Crew Dragon will stay at the ISS till March 8...when it departs from the orbital outpost at 2:31 AM, EST (11:31 PM, PST on March 7), conduct a deorbit burn at 7:50 AM, EST (4:50 AM, PST) and then splashing down into the Atlantic Ocean, off the coast of Florida, at 8:45 AM, EST (5:45 AM, PST) that same morning. Assuming that everything goes as planned during this mission, and NASA and SpaceX like the data that they obtained from this flight, the next time Crew Dragon soars to the ISS will hopefully be this July—on Demo-2. Two NASA astronauts, Bob Behnken and Doug Hurley, will be on that historic mission. After an 8-year hiatus that began with the finale of space shuttle flight STS-135 in July of 2011, astronauts will soon be lifting off from U.S. soil once more.
Saturday, March 2, 2019
SpaceX's Crew Dragon Capsule Embarks on Its Historic First Flight to the International Space Station!

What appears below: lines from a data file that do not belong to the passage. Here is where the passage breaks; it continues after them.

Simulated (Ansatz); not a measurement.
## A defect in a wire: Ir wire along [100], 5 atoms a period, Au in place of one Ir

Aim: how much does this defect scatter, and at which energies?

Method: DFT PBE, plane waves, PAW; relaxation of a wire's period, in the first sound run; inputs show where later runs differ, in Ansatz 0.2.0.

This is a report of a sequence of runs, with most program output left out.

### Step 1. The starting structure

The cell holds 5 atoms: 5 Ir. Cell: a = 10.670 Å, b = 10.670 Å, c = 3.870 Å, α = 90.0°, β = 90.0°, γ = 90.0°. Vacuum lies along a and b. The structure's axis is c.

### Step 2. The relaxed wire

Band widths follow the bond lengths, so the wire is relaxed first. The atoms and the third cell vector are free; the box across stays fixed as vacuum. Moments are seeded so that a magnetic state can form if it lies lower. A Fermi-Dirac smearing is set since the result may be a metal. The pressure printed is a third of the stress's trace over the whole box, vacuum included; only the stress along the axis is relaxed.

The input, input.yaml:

NASA, SpaceX Launch First Flight Test of Space System Designed for Crew (Press Release)
For the first time in history, a commercially-built and operated American crew spacecraft and rocket, which launched from American soil, is on its way to the International Space Station. The SpaceX Crew Dragon spacecraft lifted off at 2:49 a.m. EST Saturday on the company’s Falcon 9 rocket from Launch Complex 39A at NASA’s Kennedy Space Center in Florida.
“Today’s successful launch marks a new chapter in American excellence, getting us closer to once again flying American astronauts on American rockets from American soil,” said NASA Administrator Jim Bridenstine. “I proudly congratulate the SpaceX and NASA teams for this major milestone in our nation’s space history. This first launch of a space system designed for humans, and built and operated by a commercial company through a public-private partnership, is a revolutionary step on our path to get humans to the Moon, Mars and beyond.”
Known as Demo-1, SpaceX’s inaugural flight with NASA’s Commercial Crew Program is an important uncrewed mission designed to test the end-to-end capabilities of the new system. It brings the nation one-step closer to the return of human launches to the space station from the United States for the first time since 2011 – the last space shuttle mission. Teams still have work to do after this flight to prepare the spacecraft to fly astronauts. The best way to advance the system design was to fly this spacecraft and uncover any other areas or integrated flight changes that might be required.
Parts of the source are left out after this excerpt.